Now, we’ll make a function that randomly generates a number from 0 to 1 and returns the appropriate hole score:

function randomHoleScore(holeDist) {
const randNum = Math.random();
return [...Array(holeDist.length).keys()].find(ix=>holeDist[ix]>random)-2;
}

This will return a number from -2 to 2 (eagle to double bogey), based on the random number and the probability distribution.

Player Round

Now, we’ll make a function that will take a player’s score and probability distribution for a given hole, then return the updated score based on the output of randomHoleScore:

function playerRound(playerObj, courseObj) {
Object.values(courseObj).forEach(holeDist=>{
holeDistCopy = JSON.parse(JSON.stringify(holeDist));
holeDistCopy[1] += playerObj.SGT / (18 * 2);
holeDistCopy[2] += playerObj.SGT / (18 * 2);
playerObj.score += randomHoleScore(holeDistCopy);
})
}

Now, let’s make a function that takes each player, with a SGT and initial score, and simulates a round for each player. At the end, the player with the best score is the winner:

function simulateRound(playersArray, courseObj) {
playersArray.forEach(player=>playerRound(player, courseObj));
const bestScore = Math.max(...playersArray.map(player=>player.score));
const winners = players.filter(player=>player.score=bestScore);
return winners;
}

Simulate N Tournaments

While going through this exercise, I realized a slightly better way to do this. Here’s my final function, which makes a copy of the playersArray input and simulates N tournaments. Each player starts out with 0 wins. At the end of each tournament, winners/cowinners have their wins adjusted upwards. The function returns an object, where the keys are each player’s name and the values are the # of wins divided by N- i.e. the player’s expected win percentage:

function winProbSimulator(playersArray, courseObj, N=100) {
const winners = {};
playersArray.forEach(player=>winners[player.name]=0);
for (let i=0; i<N; i++) {
const playersCopy = JSON.parse(JSON.stringify(playersArray));
const bestScore = {score: 1000, count: 1};
playersCopy.forEach(player=>{
playerRound(player, courseObj);
if (player.score < bestScore.score) {
bestScore.score = player.score;
bestScore.count = 1;
}
else if (player.score === bestScore.score) {
bestScore.count += 1;
}
});
playersCopy.forEach(player=>{
if (player.score===bestScore.score) {
winners[player.name] += 1 / bestScore.count;
}
})
}
Object.keys(winners).forEach(key=> winners[key] /= N);
return winners;
}

Here’s an example run, with N=10,000:

This took about 8 seconds to run; functions not optimized!

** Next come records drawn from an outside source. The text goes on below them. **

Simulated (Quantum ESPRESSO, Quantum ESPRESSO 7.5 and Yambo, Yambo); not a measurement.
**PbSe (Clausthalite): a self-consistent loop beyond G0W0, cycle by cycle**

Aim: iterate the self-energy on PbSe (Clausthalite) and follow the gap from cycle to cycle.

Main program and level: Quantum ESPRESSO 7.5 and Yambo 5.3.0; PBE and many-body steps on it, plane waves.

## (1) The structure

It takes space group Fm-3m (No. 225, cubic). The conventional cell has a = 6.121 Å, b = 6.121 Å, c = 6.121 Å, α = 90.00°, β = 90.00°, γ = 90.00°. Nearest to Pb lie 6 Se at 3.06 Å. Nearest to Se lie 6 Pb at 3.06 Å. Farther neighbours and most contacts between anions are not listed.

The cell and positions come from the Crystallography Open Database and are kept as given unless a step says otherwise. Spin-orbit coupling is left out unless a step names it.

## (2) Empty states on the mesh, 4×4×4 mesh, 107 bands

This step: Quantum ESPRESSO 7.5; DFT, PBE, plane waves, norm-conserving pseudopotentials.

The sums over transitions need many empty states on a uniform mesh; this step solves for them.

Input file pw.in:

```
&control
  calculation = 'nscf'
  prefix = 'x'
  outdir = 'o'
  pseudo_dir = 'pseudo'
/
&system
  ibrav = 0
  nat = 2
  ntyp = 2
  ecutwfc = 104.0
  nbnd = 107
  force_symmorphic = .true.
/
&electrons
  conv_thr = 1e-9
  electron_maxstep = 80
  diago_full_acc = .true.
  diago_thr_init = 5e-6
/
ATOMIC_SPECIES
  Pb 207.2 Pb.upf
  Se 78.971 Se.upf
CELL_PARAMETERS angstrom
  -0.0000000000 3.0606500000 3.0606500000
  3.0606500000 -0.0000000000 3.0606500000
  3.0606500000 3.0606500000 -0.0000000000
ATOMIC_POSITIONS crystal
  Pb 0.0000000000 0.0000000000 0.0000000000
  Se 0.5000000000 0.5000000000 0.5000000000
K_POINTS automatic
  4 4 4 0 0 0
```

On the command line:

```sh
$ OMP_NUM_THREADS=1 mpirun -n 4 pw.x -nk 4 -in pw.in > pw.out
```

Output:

This output definitely passes the “sniff test”! The three players tied for the lead at the start of the day have the highest win %- and Tony Finau, the strongest player of the three, has the best chances of the three by far (30% vs ~18% for the other two). Looks like we’ve built a reasonable-looking simulator!

Conclusion

Thus concludes another exercise in golf statistics. Hope you enjoyed… just kidding, I know you didn’t, but I did!

P.S. The winner, by 1 shot, was… Si Woo Kim!

--

--